Team Pacific Rowers in Auckland beach clean-up on Rangitoto Island

That's Rangitoto Island in the background.

That’s Rangitoto Island in the background.

Rangitoto – at 600 years old the youngest island in the Hauraki Gulf – sits as a natural guardian to Auckland’s Waitemata Harbour.

All vessels that sail towards and away from the downtown skyscrapers towards the Pacific do so under the shadows of the 260-metre high volcano.

The jagged black rocks reaching out to the gulf at the island’s edges – which moat the world’s largest pohutukawa forest – bear testament to the island’s violently fiery birth.

Its location and makeup combine to turn Rangitoto into a bit of a trash net for Auckland. Rubbish is blown/dropped/flushed out by storm drains from the city and suburbs into Waitemata, from where currents take swathes of it towards Rangitoto, which means Bloody Sky in Maori.

It’s good news for the sea, not so good for the beauty of the island.

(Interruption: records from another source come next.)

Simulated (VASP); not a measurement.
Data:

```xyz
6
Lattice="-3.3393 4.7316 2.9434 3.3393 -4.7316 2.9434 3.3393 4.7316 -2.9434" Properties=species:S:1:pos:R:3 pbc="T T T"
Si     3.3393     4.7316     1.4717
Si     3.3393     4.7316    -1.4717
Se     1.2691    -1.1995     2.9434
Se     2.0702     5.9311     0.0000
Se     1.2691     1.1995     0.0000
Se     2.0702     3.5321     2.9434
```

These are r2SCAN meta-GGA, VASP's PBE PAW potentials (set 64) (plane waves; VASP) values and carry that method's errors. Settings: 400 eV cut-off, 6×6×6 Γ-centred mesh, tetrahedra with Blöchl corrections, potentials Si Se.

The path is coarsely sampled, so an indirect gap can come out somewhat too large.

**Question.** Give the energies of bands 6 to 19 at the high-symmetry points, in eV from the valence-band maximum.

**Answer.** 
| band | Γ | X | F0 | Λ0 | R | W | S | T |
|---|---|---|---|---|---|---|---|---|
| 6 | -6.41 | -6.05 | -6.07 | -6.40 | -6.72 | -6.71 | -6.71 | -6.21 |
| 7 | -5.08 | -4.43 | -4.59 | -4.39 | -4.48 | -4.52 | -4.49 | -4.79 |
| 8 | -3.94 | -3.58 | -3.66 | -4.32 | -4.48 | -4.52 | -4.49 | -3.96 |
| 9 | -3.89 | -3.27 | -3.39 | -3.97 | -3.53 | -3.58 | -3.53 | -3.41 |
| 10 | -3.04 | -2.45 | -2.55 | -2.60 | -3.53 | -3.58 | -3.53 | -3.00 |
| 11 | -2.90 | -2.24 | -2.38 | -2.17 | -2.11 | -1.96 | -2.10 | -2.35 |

It’s one of the last points plastics will pass before leaving Auckland and venturing out into the Pacific. According to Adrift.org.au, after 10 years most rubbish leaving New Zealand ends up off the coast of Chile, in South America, while some accumulates off the coast of Queensland, Australia.

On Tuesday December 3, at 7.30am, I joined Sea Cleaner, who are contracted by the Watercare Harbour Clean-Up Trust to keep the city’s waterways rubbish free, from berth U2 at Westhaven Marina in downtown Auckland. The original plan had been to go up Henderson Creek in the west of the city, but due to falling tides this was changed. We – four volunteers including regular David and a Danish and a German tourist, and the boat’s captain Ben Harris – were going to Rangitoto.

Because it acted as a trash net for the harbour, the island is a regular destination for the clean-up crew and today is my third time there. The sea is proper choppy, so Ben guides the flat bowed Phil Warren II slowly over the retreating tide, past Brown’s Island to our right until we find a landing point. Against the black rocks in the distance it is possible to see quite clearly white plastic trash. Especially the garden furniture.

The ocean collates the rubbish, which tees it up nicely to collect.

The ocean collates the rubbish, which tees it up nicely to collect.

Debris of all shapes and sizes ends up on Rangitoto, from the small clear nurdles that are the raw material for bags and other products, to tyres, to garden furniture, to kids’ toys. But from my first time on the island what really struck me was the amount of small debris there is: bottle caps; lighters; straws; cellophane wrapping from cigarette packets; tennis balls; clothes pegs; along with plenty of fragments of larger items smashed and broken down by the sharp rocks and shifting tides. To me this is evidence of items washed down storm drains from Auckland’s often brutal rain, which deposit the debris out into the harbour and then onto Rangitoto or beyond.

Head out into the harbour one morning after a storm and you can see all this debris; the cellophane from cigarette packets, along with cigarette butts, are the most prevalent.

Back to the clean up and like other areas we clear, the rubbish accumulates in specific spots, like the sea collates it for us and leaves it in easy to find batches. It’s its last-ditch attempt to get the trash out. We each take a blue sack and forage about and it’s never too long before you come across a large deposit of crap. A good way to spot it is to look for the easier to spot timber. Usually where this is found, there’s plastic. Finding plenty of rubbish feels good and bad: good because you can rid the island of a lot of plastic; bad because it is there in the first place.

After about an hour and a half scouring just a small section of the 5.5km diameter island we are back on the boat, about a dozen large sacks filled with rubbish, along with a plastic garden chair and a plastic garden table.

Rangitoto's sharp volcanic rocks that splay into the ocean help trap rubbish.

Rangitoto’s sharp volcanic rocks that splay into the ocean help trap rubbish.

I found dozens of plastic bags, close to a hundred or so bottle tops of well-known soft drinks brands and dairy brands, a LEGO man, a decent looking rugby ball (that’s filled with water), lots of straws and stirrers, and heaps of polystyrene blocks.

On the way back we stop off at Rangitoto’s wharf, which is pretty clean, before heading to the viaduct for a sweep through.

Here it tends to be small debris too: fag butts; straws; stirrers, none of which will degrade completely for years and may too, at some point, make its way to Rangitoto Island, one of Auckland’s most valuable seacleaners.